Our Brand is Crisis is a documentary chronicling the 2002 Bolivian presidential election, and the Greenville Carville Shrum’s (GCS), an American consulting firm, involvement in the campaign. The main candidates in the election were Gonzalo Sanchez De Lozado (Goni) of the MNR party and Evo Morales of the MAS party. The film focuses on the problems within Bolivia, what the candidates promise and how GCS helps Goni use American style campaign tactics to try and win re-election, even though American politics are very different from Bolivian politics. The film begins and ends with a fatal revolt in which and Goni is eventually removed from power and forced to seek asylum in the United States.

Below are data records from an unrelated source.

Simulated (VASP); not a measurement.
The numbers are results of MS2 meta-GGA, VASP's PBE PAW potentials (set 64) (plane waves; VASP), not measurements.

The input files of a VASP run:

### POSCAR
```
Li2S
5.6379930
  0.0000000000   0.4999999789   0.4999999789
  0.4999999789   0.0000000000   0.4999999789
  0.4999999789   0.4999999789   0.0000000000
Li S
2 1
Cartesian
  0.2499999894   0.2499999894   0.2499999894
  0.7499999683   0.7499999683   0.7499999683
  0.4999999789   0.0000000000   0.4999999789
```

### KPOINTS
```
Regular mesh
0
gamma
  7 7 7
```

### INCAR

GCS employed popular market strategies from the US, it took the concerns of the nation and sold its solution as an image, or “brand” without any substance. While they succeeded in getting Goni elected to office, GCS neglected the concerns of the people and instead capitalized upon them through manipulation to elect a politician who planned to change the Bolivian economic structure to one more dependent on foreign economic giants. It allowed for the opening of economic policy beneficial for foreign interests, and according to James Cypher, “Transnational corporations, particularly in the financial realm, used their extensive influence to consolidate a policy that promised to open virtually all areas of the Latin American economies to foreign investment and unrestrained financial flows across borders” (Cypher 47). Cypher’s article , The Slow Death of the Washington Consensus on Latin America , explains that this move towards a more globalized economy was marketed to Bolivian voters as a solution to national debt. This debt had caused huge economic disparity in the country and the solution was very appealing to those that did not realize that the low wages for ingenious families and general economic turmoil, exept within a very small percentage of the population, was brought on by the exploitation of the country’s resourses by large multi-national corporations. In a book by John Perkins called Confessions of an Economic Hit Man, he talks about how the realization of this global economic exploitation of native people might have led to a growth in support of Goni’s political rival, Morales.
The backlash Goni faced for his economic policy, as well as raising taxes eventually leads to his resignation shortly after he won the elections with little more than 22% of the final vote. Goni’s lack of widespread support contributed to the quick disintegration of his government, and led to the spread of riots in the country. Support began to form around his rival Evo Morales, who is the current President of Bolivia and is of native ethnicity. Throughout much of the film, Goni suffered in part due to the perception that he was too sympathetic to America, something the American campaign workers reinforced. Anti-Americanism and the growth of native groups is common in Latin America, where people view the US as exploiters of their natural resources. Perkins writes of one instance where: “On May 7, 2003, a group of American lawyers representing more than thirty thousand indigenous Ecuadorian people filed a $1 billion lawsuit against ChevronTexaco Corp.” This and other confrontations between Latin America and foreign investors are likely to become more and more commonplace. Perkins writes, “Third world debt has grown to more than $2.5 trillion, and the cost of servicing it – over $375 billion per year as of 2004 – is more than all third world spending on health and education, and twenty times what developing countries receive annually in foreign aid.” Chasteen explains these uprisings as a way for the Latin American people to return to “economic independence” (Chasteen 312).
The riots at the end of the film that cause Goni to flee the country are very similar to the violence we have seen depicted in all the films we have watched so far in class; and I think it is very telling of the mind-set of Latin American people when they are saddled with decisions on running their country that they do not support but don’t have the power to change because of corruption and favoritism to elite classes present in their governments. It seems as though Latin America suffers from a false sense of democracy that does not present a channel of change for those that feel unrepresented by the government.